Three NSO-attributed domains beyond what was published in S001. The naming pattern is consistent — szaldin and endtwoend follow the same QA/test cadence as the article’s qaintqa.com and nsoqa.com. None has shown observable operational activity since the V1 era; the DNS history records are sparse to absent for szaldin.com specifically (which may have existed in the registration record but never received a public-facing A record).

The era-translation rule passes its first concrete test. The capability the article exercised in 2016 reproduces in 2026 against a different product, and produces an answer set that includes the article’s known result plus three new findings.

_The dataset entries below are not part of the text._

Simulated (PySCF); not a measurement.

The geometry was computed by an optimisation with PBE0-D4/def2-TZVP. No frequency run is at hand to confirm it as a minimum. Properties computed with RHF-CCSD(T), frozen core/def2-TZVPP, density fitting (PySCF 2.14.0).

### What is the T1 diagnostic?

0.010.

Pass 3 — Certificate Transparency Archive

CT logs cover certificate issuance — every cert issued by a participating CA, from roughly 2013 onward. They do not cover deployment (a cert can be issued and never deployed; or deployed without ever entering CT). For the V1 cluster they’re a partial but valuable retrospective view that’s independent of any commercial scanner index.

Querying the CT issuance archive for webadv.co returns 24 certificates. Two are from the V1 era:

  • 2015-05-19 — *.webadv.co wildcard, issued by Comodo RSA Domain Validation Secure Server CA.
  • 2016-04-18 — *.webadv.co wildcard, issued by the same Comodo RSA DV CA.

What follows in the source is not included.